Comment 60 for bug 1493303

Revision history for this message
OpenStack Infra (hudson-openstack) wrote : Fix merged to swift (master)

Reviewed: https://review.openstack.org/270233
Committed: https://git.openstack.org/cgit/openstack/swift/commit/?id=58359269b0e971e52f0eb7f97221566ca2148014
Submitter: Jenkins
Branch: master

commit 58359269b0e971e52f0eb7f97221566ca2148014
Author: Samuel Merritt <email address hidden>
Date: Tue Dec 8 16:36:05 2015 -0800

    Fix memory/socket leak in proxy on truncated SLO/DLO GET

    When a client disconnected while consuming an SLO or DLO GET response,
    the proxy would leak a socket. This could be observed via strace as a
    socket that had shutdown() called on it, but was never closed. It
    could also be observed by counting entries in /proc/<pid>/fd, where
    <pid> is the pid of a proxy server worker process.

    This is due to a memory leak in SegmentedIterable. A SegmentedIterable
    has an 'app_iter' attribute, which is a generator. That generator
    references 'self' (the SegmentedIterable object). This creates a
    cyclic reference: the generator refers to the SegmentedIterable, and
    the SegmentedIterable refers to the generator.

    Python can normally handle cyclic garbage; reference counting won't
    reclaim it, but the garbage collector will. However, objects with
    finalizers will stop the garbage collector from collecting them* and
    the cycle of which they are part.

    For most objects, "has finalizer" is synonymous with "has a __del__
    method". However, a generator has a finalizer once it's started
    running and before it finishes: basically, while it has stack frames
    associated with it**.

    When a client disconnects mid-stream, we get a memory leak. We have
    our SegmentedIterable object (call it "si"), and its associated
    generator. si.app_iter is the generator, and the generator closes over
    si, so we have a cycle; and the generator has started but not yet
    finished, so the generator needs finalization; hence, the garbage
    collector won't ever clean it up.

    The socket leak comes in because the generator *also* refers to the
    request's WSGI environment, which contains wsgi.input, which
    ultimately refers to a _socket object from the standard
    library. Python's _socket objects only close their underlying file
    descriptor when their reference counts fall to 0***.

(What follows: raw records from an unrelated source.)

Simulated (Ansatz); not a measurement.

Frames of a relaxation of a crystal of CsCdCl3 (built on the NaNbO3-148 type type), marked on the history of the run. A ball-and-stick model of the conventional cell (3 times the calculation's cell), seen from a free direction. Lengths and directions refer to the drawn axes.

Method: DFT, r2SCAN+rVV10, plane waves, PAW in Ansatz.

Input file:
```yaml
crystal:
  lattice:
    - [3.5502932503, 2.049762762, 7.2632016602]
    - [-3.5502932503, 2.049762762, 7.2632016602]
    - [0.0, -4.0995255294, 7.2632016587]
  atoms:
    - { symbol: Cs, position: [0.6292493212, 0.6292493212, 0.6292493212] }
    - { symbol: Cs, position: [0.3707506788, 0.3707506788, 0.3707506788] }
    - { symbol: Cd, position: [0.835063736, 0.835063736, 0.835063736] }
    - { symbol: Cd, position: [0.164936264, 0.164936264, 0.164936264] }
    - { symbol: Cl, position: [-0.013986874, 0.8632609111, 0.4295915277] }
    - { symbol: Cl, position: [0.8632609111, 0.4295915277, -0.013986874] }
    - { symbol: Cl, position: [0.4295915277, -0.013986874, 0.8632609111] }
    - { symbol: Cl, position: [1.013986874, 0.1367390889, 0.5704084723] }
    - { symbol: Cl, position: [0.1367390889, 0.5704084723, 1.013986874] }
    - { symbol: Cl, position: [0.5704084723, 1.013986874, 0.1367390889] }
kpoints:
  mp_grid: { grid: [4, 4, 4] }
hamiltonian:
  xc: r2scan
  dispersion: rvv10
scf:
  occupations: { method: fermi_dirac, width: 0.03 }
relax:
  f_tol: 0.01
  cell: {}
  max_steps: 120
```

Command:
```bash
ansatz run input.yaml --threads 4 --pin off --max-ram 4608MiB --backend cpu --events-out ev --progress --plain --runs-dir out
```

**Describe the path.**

    This commit makes SegmentedIterable.close() call
    self.app_iter.close(), thereby unwinding its generator's stack and
    making it eligible for garbage collection.

    * in Python < 3.4, at least. See PEP 442.

    ** see PyGen_NeedsFinalizing() in Objects/genobject.c and also
       has_finalizer() in Modules/gcmodule.c in Python.

    *** see sock_dealloc() in Modules/socketmodule.c in Python. See
        sock_close() in the same file for the other half of the sad story.

    This closes CVE-2016-0738.

    Closes-Bug: 1493303

    Co-Authored-By: Kota Tsuyuzaki <email address hidden>

    Change-Id: Ib86c4c45641485ce1034212bf6f53bb84f02f612